BERNARD LEWIS: Thank you. That's a very good question. May I rephrase it slightly and, instead of religion and politics, say church and state?

In the Western world, religion and politics were represented by two different institutions. In the New Testament, Christians are instructed to render unto Caesar what is Caesar's and unto God what is God's, Caesar meaning the state and God meaning the church.

The word "church" has two meanings. It's a building which is a place of worship and study. It's also a great institution, with its own laws, its own customs, its own history, its own personnel, and so on. In that sense, there is no equivalent in Islam at all. The mosque is a building. That's all. We cannot in any sense speak of the mosque as an institution.

The reason is very simple. Jesus was crucified, and his followers were a persecuted minority for centuries, until they were able to convert a Roman emperor and gradually take over. Islam triumphed during the lifetime of the founder. Muhammad was not persecuted. He was not put to death. He became the ruler, the head of a state which soon became an empire. He did what rulers do. He not only promulgated laws, he enforced them. He raised armies, he fought wars, and so on and so on and so on.

So in the sacred traditions of Islam, you have all sorts of matters which in the Western world would be regarded as secular. In the Islamic tradition they are in no way separable from the rest. The whole idea of a separation between church and state is alien to Islam. In classical Arabic, you don't have any pairs of words corresponding to "religious and secular," "sacred and profane," "spiritual and temporal," and so on and so forth. That's a vocabulary which was eventually developed in Arabic by Arabic-speaking Christians and didn't come into Islamic usage until comparatively modern times. This whole issue was unknown, and therefore meaningless.

Now, of course, it has become very meaningful. We have seen now for some time a gradual imitation of Western and, more specifically, Christian practice in the Muslim world. There is now in many Muslim countries a kind of religious organization, with a hierarchy of muftis and others running it Christian-style. You see this most clearly in present-day Iran, where they have created the Muslim equivalent of a papacy and college of cardinals and, above all, an inquisition.

QUESTION: You mentioned the Ottoman and Muslim articles referring to the Austrians as infidels. I was interested to know how it's different from the imperialistic European articles referring to Arabs and Muslims as barbarians or savages. Is it just a question of terminology or does it go beyond that?

BERNARD LEWIS: In the Western world, it was normal to classify people by nationality. This has been the modern practice. In doing that to their new imperial subjects, they were treating them no differently from the way they treated themselves and their own subjects at home. It was simply applying the same system at home and abroad, which is, of course, what the Muslims did, too, the other way around. They conquered territories in Europe and Asia and Africa, and they applied a religious classification.

We all tend to see others in terms of ourselves. It's part of human nature.

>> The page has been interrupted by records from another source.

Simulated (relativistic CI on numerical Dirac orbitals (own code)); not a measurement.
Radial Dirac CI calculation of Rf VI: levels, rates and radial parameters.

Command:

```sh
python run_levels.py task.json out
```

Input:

QUESTION: Maybe it's bravado, but the president of Iran wants to annihilate Israel. If the president were here, what would you say to him? How would you address the youth of Iran? That pretty much will possibly change the makeup of the country.

BERNARD LEWIS: What I would say to the president I can't repeat in polite company.

As regards the youth, I think that is our best hope. There is a great deal of evidence from various sources that the present regime in Iran has become extremely unpopular. Thanks to the wonders of modern communications, there are ways of keeping in touch undreamt-of in the past—and, as I said, many indications of a rising discontent within the regime, directed, more particularly, against the president.
There are two oppositions in Iran at the present time. There's the opposition within the regime and the opposition against the regime. Both of them are against the president.

QUESTION: Professor Lewis, can you tell us about the Muslim concept of free will? Is it a deterministic religion or is there free will that would allow these young students to indeed defy the religious doctrines as propounded by the ayatollahs?

BERNARD LEWIS:
This has been an ongoing debate for many centuries within the Muslim world. Among Muslim writers on the subject, including both the classical philosophical and juristic literature, you find both points of view. On the one hand, there are those who say that everything is preordained; everything is determined by fate. There is a saying attributed to the Prophet, "Nothing shall befall us save what God has written down for us." That's attributed to the Prophet. On the other hand, there are others that insist that there is free will.

I think the best answer to this is given by a Muslim tract—I'm afraid I don't remember the author's name, but it's a classical Muslim tract—who says that he feels that the best answer to this question, which, as I said, was intensely debated for centuries in Islam—he says that it's like a game of chess. Your fate is determined by the throw of the dice, but you still have choices and you can win or lose the game.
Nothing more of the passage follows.